Discussion in 'Band Management [BG]' started by Ordos2, Apr 15, 2006.

  1. Ordos2


    Jan 16, 2005
    Hi, this is my first post, though i have been stalking the board forever ;D

    The thing is I'm kinda in a sticky situation and I noticed you guys have lots of oppinions :p

    ATM I'm forming a band where we agreed to keep things simple with only 3 members: me on bass, a friend on guitar & vocal, and our drummer buddy.

    Now, I have another friend (guitarist) who I also promised to play with but I wouldn't stand having yet another band ATM.

    So, how can i convince my friends to let my other friend in on the project? =) any thoughts and arguments are welcome.
  2. ebe9


    Feb 26, 2006
    South Africa
    Very simple............

    Ask them.

    Let him audition for the bad (is he a rhythm/lead or both guitarist)
  3. Akami

    Akami Four on the floor

    Mar 6, 2005
    Yeah, do a little playing together and see if it works.
  4. Ordos2


    Jan 16, 2005
    Well, we have jammed all 4 of us in the past, it's not that it doesn't work, we share some musical interest ect. It's just that they wanted to keep the band simple, thus only having 1 guitar, bass and drums.

    We will be playing some QOTSA-like rock where I can fuzz up the bass when we need the extra kick. then again we will also play some catchy rock'n'roll where we would benefit from having 2 guitars.

    come on people :D why is 2 guitars better then 1? =)
  5. snappytom

    snappytom Supporting Member

    Aug 17, 2005
    "... why is 2 guitars better then 1? ...."

    It's not always better .... it depends on the guitarists skill level, the sound you are looking for, the music you want to play, etc ......

    We were a 3 piece band (+vocalist) for a long time. We added 2nd guitarist last fall and now have what I call a solid band. The guitarists complement each other rather than compete, each has different skills, and having another "voice" in the mix allows us to do material that we would not have considered before.

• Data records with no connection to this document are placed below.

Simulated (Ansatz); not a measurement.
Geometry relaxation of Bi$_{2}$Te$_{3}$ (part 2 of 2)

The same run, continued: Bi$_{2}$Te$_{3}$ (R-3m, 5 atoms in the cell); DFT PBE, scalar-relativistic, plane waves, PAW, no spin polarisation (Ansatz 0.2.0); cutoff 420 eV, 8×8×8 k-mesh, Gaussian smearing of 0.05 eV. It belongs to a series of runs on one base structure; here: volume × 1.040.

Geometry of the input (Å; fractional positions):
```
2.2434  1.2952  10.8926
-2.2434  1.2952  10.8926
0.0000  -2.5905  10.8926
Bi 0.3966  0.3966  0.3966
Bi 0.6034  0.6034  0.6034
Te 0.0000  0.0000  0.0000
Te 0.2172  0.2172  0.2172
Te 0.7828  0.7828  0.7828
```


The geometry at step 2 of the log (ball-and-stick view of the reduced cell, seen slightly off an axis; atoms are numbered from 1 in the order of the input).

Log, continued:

    For what I want to do, I doubt I would ever play in a 3 piece again.

    Like Akami said, play with 4 and see if it works. Or maybe give a few "guest spotlight" tunes to the 4th guitarist so he can participate a bit w/o totally stepping on the simple sound you are looking for.
  6. Dkerwood


    Aug 5, 2005
    It's all about voice. If your one guitarist is sufficient to cover leads and rhythm on his lonesome, then super. If your bass chops are sufficient to add some rhythm underneath, cool.

    Yes, a 3 piece is a lot simpler. It's easier to schedule gigs and rehearsals, and you get a substantially larger amount of money when you get paid.

    Of course, then you have to decide what you're going to do when it comes time for that guitar solo, and there's no chords underneath it... We've learned that you can "wash" cymbals from the drummer to fill some of that space, but there's nothing like actually having another guitarist or keyboardist there holding everything down.

    The challenge is having something for each guy to play that is musical. That means sometimes one of them perhaps shouldn't play, or that one guy might play sustained while the other plays rhythmically, or that you might swap voicings...


    1. Another instrumental voice to sing out.
    2. In the case of harmonies, it might provide another voice to sing in a mic.
    3. Different timbre - ie acoustic guitar on rhythm while the electric complements it.
    4. IMHO, 4 guys feels more like a "real" band. Also, the bigger your group, the more impressive it feels to the audience, IMHO.
    5. Takes a lot of pressure off of your one guitarist. If he has to sing, for example, while playing something difficult, that can put a lot of pressure on even the best player.
    6. Likewise, it takes a lot of pressure off of you. You no longer have to try and cover all that chordal space, but you still can if you want.
    7. Covers "guitar parts" while the other guitarist is taking a solo.
    8. Chords are necessary to imply harmonic structure. Leads are necessary to provide counter melodies to the vocal.
    9. 4 guys means that while one guy is tuning (silently, of course), the others can still be playing - read, "no dead air"...
    10. If you have technical failure on one guitar part, the other can carry on until the end of the song.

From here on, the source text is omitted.